UNITY OF CHRIST'S PASCHAL MYSTERY
The summit of the Liturgical Year is the Easter Triduum. The Paschal Triduum is a single liturgical celebration that spans three days. It begins on the Thursday before Easter and ends the evening of Easter Sunday. Though chronologically three days, they are liturgically one day unfolding for us the unity of Christ's Paschal Mystery.
Another unique element about the Paschal Triduum is that a single liturgy encompasses all three days. It is not three separate liturgies. This is best seen when all three days are celebrated physically in the same church. At the end of the Mass on Holy Thursday, you’ll notice there is no final blessing or dismissal. People are invited to pray quietly before the Blessed Sacrament and then leave when they are ready. The liturgy doesn’t formally conclude; it simply pauses.
It picks up again on Good Friday with the Solemn Celebration of the Lord’s Passion. You’ll notice that this solemn liturgy doesn’t have the usual, formal beginning we are used to: the entrance procession or greeting by the priest. Rather, the priest and ministers enter the sanctuary when they are ready and, after prostrating before the altar, they simply pick up where they left off the evening before. Like Holy Thursday, the Good Friday liturgy doesn’t have a formal dismissal; rather, the priest simply says a prayer over the people before departing. Another pause.

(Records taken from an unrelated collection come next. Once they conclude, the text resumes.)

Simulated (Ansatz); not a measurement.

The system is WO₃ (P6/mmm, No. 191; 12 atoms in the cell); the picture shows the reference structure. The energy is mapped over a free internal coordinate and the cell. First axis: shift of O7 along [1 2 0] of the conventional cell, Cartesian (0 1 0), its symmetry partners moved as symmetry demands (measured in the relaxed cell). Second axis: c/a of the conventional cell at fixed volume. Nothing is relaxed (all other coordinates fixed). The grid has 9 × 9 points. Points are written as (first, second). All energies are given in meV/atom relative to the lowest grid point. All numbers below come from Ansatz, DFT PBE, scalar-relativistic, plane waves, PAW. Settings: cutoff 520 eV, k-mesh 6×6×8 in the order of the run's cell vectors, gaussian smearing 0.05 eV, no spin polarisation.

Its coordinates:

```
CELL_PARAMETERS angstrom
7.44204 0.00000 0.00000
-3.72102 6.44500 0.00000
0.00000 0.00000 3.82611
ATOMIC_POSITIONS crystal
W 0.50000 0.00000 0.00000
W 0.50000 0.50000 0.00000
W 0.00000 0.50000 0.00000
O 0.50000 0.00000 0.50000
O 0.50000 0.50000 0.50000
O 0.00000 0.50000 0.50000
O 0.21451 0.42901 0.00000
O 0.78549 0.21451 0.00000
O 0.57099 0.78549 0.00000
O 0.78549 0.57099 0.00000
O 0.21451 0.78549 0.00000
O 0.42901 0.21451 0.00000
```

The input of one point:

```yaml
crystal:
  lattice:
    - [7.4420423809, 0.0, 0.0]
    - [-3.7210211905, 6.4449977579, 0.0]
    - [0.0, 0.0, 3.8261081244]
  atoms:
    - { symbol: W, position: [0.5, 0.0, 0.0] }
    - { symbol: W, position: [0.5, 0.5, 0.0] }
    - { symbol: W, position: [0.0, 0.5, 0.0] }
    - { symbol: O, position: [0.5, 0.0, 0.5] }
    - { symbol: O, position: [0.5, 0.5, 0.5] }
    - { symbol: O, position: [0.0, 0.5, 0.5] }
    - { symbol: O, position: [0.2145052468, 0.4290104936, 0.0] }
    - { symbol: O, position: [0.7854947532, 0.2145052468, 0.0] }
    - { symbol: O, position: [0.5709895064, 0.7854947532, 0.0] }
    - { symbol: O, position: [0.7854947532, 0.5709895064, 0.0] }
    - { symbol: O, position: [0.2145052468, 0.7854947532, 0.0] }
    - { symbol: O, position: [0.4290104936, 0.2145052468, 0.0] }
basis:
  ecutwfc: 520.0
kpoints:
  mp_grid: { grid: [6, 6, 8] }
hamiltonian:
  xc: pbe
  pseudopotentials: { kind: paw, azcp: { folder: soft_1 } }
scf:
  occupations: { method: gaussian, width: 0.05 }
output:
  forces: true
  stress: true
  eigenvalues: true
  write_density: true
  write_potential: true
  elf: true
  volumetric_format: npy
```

And although the Easter Vigil begins with the sign of the cross, it begins in a different location — outside, around a fire without an opening song or procession. We pick up our prayer from where we left off the day before. And it is only at the end of the Easter Vigil Mass we hear the formal dismissal of the assembly, “Mass is ended,” with the double alleluia. The Easter Vigil, which always is to begin after sunset on Saturday, takes place on the third day of the Triduum, so the vigil is considered the Easter Mass. Subsequent Masses are celebrated on Sunday for those unable to attend the vigil.